Drainage Fracture Height Characterization Using Rayleigh Frequency Shift Distributed Strain Sensing (RFS-DSS) in a Vertical Monitoring Well from HFTS-2

April 28, 2026

 

For this month’s ResFrac Office Hours, we had a presentation from Jiehao Wang, Geomechanics Specialist with Chevron, titled “Drainage Fracture Height Characterization Using Rayleigh Frequency Shift Distributed Strain Sensing (RFS-DSS) in a Vertical Monitoring Well from HFTS-2.”

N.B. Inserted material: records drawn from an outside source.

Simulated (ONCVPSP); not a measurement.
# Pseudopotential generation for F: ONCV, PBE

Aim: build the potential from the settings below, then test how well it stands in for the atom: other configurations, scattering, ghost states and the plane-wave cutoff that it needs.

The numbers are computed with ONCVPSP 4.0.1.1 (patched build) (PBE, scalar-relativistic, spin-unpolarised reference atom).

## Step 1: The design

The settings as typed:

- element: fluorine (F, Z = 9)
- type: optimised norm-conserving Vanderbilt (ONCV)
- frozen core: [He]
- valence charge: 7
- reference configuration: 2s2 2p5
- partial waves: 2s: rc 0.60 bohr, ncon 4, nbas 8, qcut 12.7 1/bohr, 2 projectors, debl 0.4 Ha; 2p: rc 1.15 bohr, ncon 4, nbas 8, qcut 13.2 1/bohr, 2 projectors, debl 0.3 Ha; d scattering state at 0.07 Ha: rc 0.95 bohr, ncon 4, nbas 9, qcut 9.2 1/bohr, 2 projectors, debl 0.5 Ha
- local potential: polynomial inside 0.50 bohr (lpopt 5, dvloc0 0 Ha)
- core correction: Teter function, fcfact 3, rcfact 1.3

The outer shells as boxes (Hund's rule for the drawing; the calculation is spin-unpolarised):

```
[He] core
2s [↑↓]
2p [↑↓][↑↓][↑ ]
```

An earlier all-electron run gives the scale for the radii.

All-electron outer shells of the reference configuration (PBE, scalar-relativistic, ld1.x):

Abstract: Understanding drainage fracture height is critical for optimizing multi-bench unconventional reservoir development and improving forecasting reliability. Rayleigh Frequency Shift Distributed Strain Sensing (RFS-DSS) can measure strain changes along fiber during hydraulic fracturing and production. RFS-DSS data acquired from fiber installed in vertical offset wells show potential for characterizing drainage fracture height. This study revisits the HFTS-2 dataset and provides new insights into the potential of RFS-DSS for drainage fracture height characterization through cross-disciplinary data analysis and numerical modeling.

This study first conducts a series of synthetic simulations using a fully coupled reservoir geomechanics model to characterize the strain responses induced by pressure depletion. Then, a cross-disciplinary analysis of the HFTS-2 dataset was performed, including RFS-DSS, low-frequency DAS, microseismic, pressure gauge, geochemistry, and geological lithology data. It enables a comparison between drainage height interpreted by RFS-DSS and created/drainage fracture height determined by other surveillance methods. This is followed by a field-scale fracturing and production simulation to further validate the interpretation.

Simulation results from synthetic cases with various fracture and reservoir configurations were used to build a reference catalogue that supports the interpretation of RFS-DSS data in field applications. The RFS-DSS data in HFTS-2 was acquired during a well interference test. Pressure gauges show continuous pressure decrease in far-field even when wells are shut-in, enabling the interpretation of drainage height using this dataset. After 13 months of production, the RFS-DSS-interpreted drainage height was approximately 40% of the created fracture height. This interval is effectively bounded by calcite-rich layers above and below. A field-scale model of HFTS-2 successfully reproduced the observed RFS-DSS strain pattern during the interference test and confirmed that the compressive strain zone corresponds to the drainage height.

This paper demonstrates the potential of RFS-DSS in characterizing drainage fracture height and performing production allocation. RFS-DSS in vertical monitoring wells provides a more complete picture of vertical drainage profile compared to pressure gauge arrays and geochemistry methods, thanks to its spatially continuous measurement. Its application in multi-bench unconventional reservoirs has the potential to support the optimization of development strategies and completion designs, as well as the improvement of production forecasting.